Not even Climate Change can speed up the government, I begin with my first Theory of Change, that if I could understand how nature was changing places, I could understand how to protect people.
I believed from the beginning in the success of government actors, especially the United Nations, I heard about the Kyoto Protocol as a way to make social change. The United Nations lived in my mind as a guiding light. After entering government myself, I began to see that this theory of change was not right.

I directed my career to the physical sciences and government, thinking of science as my ally. If I used science, I could prove that the government needed to make changes in response to climate change. Instead, at my first science job I found that the government didn’t run on data. Making money is important to cities, that’s how they pay for city services.
I thought, maybe the problem is which government I work for. I’ll try a place dedicated to science. I went to a public agency that governs the environment. I did find in the new place that there was less competition between science and economic opportunities. The institution implemented the environmental laws passed by the legislature. The work was driven by interpretations of those laws and ran several programs that measure and reduce air, water and land pollution.
When it comes to dealing with climate change, new laws are being passed to create specific solutions, such as reducing vehicle emissions or reducing greenhouse gas emissions from certain businesses. In the long term, I believe that the organization will change to measure and reduce heat trapping air pollutants.
The organization felt like a very diffuse way to make an impact. I play a role to help the machine run. The laws and the programs would one day change. That would mean new programs to the correct problem of climate change. I became dubious that this impact was enough for me.
The institution’s relationship with the general public was poor. The measures of the institution’s effectiveness were not meaningful. Few people understood how things worked. There was little institutional emphasis on accessibility and communication which meant often problems were not understood. Those in power had trouble making time to address the problems. The public didn’t have the years it took to get up to speed on the problems. Very little created any impetus for change. So like watching moss grow, to make change through the government required a long, long time commitment. Multiple careers.
Government is just not nimble enough to respond to climate change. The institutional footprint is not correctly sized for the most painful climate change impacts. I was hurt and frustrated when I learned that even immense shocks could not wake the system from its slumber. After the Paradise wildfires in 2018, I was offered an opportunity to ask the California Department of Resources what they had changed to adapt to the crisis. The woman looked at me and blinked. Then calmly stated not much had changed.

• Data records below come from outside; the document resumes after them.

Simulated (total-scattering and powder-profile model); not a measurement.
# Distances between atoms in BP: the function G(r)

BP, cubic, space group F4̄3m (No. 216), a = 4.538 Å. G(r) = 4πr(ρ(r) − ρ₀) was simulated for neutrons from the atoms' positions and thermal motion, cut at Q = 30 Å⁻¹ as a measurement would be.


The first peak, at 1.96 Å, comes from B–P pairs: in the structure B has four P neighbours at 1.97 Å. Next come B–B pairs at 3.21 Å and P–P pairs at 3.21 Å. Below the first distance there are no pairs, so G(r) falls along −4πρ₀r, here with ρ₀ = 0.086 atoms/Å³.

The final test came when the institution that I worked for faced a similar challenge in 2020. Wildfires struck communities all over Oregon. The result was a nutty organizational response where meetings were scheduled back to back every day of the week on the hour. They scheduled meetings and then deleted them, only to reschedule them again. There was no leadership, there was no vision for helping people. My family lost their home in that fire, and advised them against trying to find government resources. They just weren’t there in a capacity that wouldn’t add to the pain.
That brings me to the present. My theory of change. I am not one who can live on a diet of incremental change. I’m passionate, and the problems that interest me are one’s that are urgent. I thought that is why I was working against climate change. I thought it was a crisis. I see loss of life and livelihood now. However, for the government, time is not running out. Government will work at a glacial page, and even glacial melt isn’t going to change that.